Heteroscedasticity Consistent Standard Errors

The post is about “Heteroscedasticity Consistent Standard Errors and Variances.

$\sigma_i^2$ are rarely known. However, there is a way of obtaining consistent estimates of variances and covariances of OLS estimators even if there is heteroscedasticity.

White’s Heteroscedasticity Consistent Standard Errors and Variances

White’s heteroscedasticity-corrected standard errors are known as robust standard errors. White’s heteroscedasticity-corrected standard errors are larger (maybe smaller too) than the OLS standard errors and therefore, the estimated $t$-values are much smaller (or maybe larger) than those obtained by the OLS.

Comparing the OLS output with White’s heteroscedasticity consistent standard errors (variances) may be useful to see whether heteroscedasticity is a serious problem in a particular set of data.

Plausible Assumptions about Heteroscedasticity Patterns

Assumption 1: The error variance is proportional to $X_i^2$

Heteroscedasticity Consistent standard errors and Variances

$$E(u_i^2)=\sigma^2 X_i^2$$
It is believed that the variance of $u_i$ is proportional to the square of the $X$ (in graphical methods or Park and Glejser approaches).

One may transform the original model as follows:

\begin{align}\label{assump1}
\frac{Y_i}{X_i} &=\frac{\beta_1}{X_i} + \beta_2 + \frac{u_i}{X_i} \nonumber \\
&=\beta_1 \frac{1}{X_i} + \beta_2 + v_i,\qquad \qquad (1)
\end{align}

where $v_i$ is the transformed disturbance term, equal to $\frac{u_i}{X_i}$. It can be verified that

\begin{align*}
E(v_i^2) &=E\left(\frac{u_i}{X_i}\right)^2\\
&=\frac{1}{X_i^2}E(u_i^2)=\sigma^2
\end{align*}

Hence, the variance of $v_i$ is now homoscedastic, and one may apply OLS to the transformed equation by regressing $\frac{Y_i}{X_i}$ on $\frac{1}{X_i}$.

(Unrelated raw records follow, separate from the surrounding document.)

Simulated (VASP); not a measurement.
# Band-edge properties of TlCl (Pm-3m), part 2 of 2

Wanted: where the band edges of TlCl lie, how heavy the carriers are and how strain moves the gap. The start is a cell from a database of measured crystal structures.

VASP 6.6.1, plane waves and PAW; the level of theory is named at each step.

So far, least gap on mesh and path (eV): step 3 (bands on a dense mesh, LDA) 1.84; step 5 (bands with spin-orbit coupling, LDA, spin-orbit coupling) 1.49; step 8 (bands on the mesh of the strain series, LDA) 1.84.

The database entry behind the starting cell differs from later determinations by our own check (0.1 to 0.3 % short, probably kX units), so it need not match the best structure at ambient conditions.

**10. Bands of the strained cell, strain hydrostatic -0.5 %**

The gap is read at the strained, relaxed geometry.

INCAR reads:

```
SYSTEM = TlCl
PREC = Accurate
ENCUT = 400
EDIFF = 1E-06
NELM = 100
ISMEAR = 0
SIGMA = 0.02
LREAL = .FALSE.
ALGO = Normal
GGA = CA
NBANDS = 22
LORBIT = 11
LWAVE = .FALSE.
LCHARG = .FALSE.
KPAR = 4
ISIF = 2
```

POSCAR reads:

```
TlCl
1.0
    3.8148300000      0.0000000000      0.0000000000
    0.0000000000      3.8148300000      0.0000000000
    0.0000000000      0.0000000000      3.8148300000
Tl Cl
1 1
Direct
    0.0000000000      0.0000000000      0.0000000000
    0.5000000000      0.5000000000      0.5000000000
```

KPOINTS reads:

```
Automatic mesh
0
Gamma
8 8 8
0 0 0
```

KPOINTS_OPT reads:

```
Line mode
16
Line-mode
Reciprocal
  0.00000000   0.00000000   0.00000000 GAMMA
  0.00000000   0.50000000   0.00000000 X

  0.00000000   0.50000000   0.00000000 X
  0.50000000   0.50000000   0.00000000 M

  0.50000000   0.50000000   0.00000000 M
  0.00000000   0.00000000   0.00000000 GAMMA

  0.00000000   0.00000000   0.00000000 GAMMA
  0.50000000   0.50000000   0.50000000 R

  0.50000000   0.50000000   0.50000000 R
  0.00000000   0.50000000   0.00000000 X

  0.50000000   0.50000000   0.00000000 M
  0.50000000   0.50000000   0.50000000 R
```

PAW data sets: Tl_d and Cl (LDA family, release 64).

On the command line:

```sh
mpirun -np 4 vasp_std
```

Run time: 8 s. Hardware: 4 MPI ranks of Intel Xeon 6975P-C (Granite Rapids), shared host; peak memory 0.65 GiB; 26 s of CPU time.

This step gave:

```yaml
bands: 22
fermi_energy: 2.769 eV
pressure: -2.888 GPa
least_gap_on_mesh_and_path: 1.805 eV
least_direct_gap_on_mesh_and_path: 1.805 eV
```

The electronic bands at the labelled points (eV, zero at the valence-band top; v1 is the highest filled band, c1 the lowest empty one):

Notice that in the transformed regression the intercept term $\beta_2$ is the slope coefficient in the original equation and the slope coefficient $\beta_1$ is the intercept term in the original model. Therefore, to get back to the original model multiply the estimated equation (1) by $X_i$.

Assumption 2: The Error Variance is Proportional to $X_i$

The square root transformation: $E(u_i^2) = \sigma^2 X_i$

Heteroscedasticity Consistent Variances

If it is believed that the variance of $u_i$ is proportional to $X_i$, then the original model can be transformed as

\begin{align*}
\frac{Y_i}{\sqrt{X_i}} &= \frac{\beta_1}{\sqrt{X_i}} + \beta_2 \sqrt{X_i} + \frac{u_i}{\sqrt{X_i}}\\
&=\beta_1 \frac{1}{\sqrt{X_i}} + \beta_2\sqrt{X_i}+v_i,\quad\quad (a)
\end{align*}

where $v_i=\frac{u_i}{\sqrt{X_i}}$ and $X_i>0$

$E(v_i^2)=\sigma^2$ (a homoscedastic situation)

One may proceed to apply OLS on equation (a), regressing $\frac{Y_i}{\sqrt{X_i}}$ on $\frac{1}{\sqrt{X_i}}$ and $\sqrt{X_i}$.

Note that the transformed model (a) has no intercept term. Therefore, use the regression through the origin model to estimate $\beta_1$ and $\beta_2$. To get back the original model simply multiply the equation (a) by $\sqrt{X_i}$.

Consider a case of $intercept = 0$, that is, $Y_i=\beta_2X_i+u_i$. The transformed model will be

\begin{align*}
\frac{Y_i}{\sqrt{X_i}} &= \beta_2 \sqrt{X_i} + \frac{u_i}{\sqrt{X_i}}\\
\beta_2 &=\frac{\overline{Y}}{\overline{X}}
\end{align*}

Here, the WLS estimator is simply the ratio of the means of the dependent and explanatory variables.

Assumption 3: The Error Variance is proportional to the Square of the Mean value of $Y$

$$E(u_i^2)=\sigma^2[E(Y_i)]^2$$

The original model is $Y_i=\beta_1 + \beta_2 X_i + u_I$ and $E(Y_i)=\beta_1 + \beta_2X_i$

The transformed model

\begin{align*}
\frac{Y_i}{E(Y_i)}&=\frac{\beta_1}{E(Y_i)} + \beta_2 \frac{X_i}{E(Y_i)} + \frac{u_i}{E(Y_i)}\\
&=\beta_1\left(\frac{1}{E(Y_i)}\right) + \beta_2 \frac{X_i}{E(Y_i)} + v_i, \quad \quad (b)
\end{align*}

where $v_i=\frac{u_i}{E(Y_i)}$, and $E(v_i^2)=\sigma^2$ (a situation of homoscedasticity).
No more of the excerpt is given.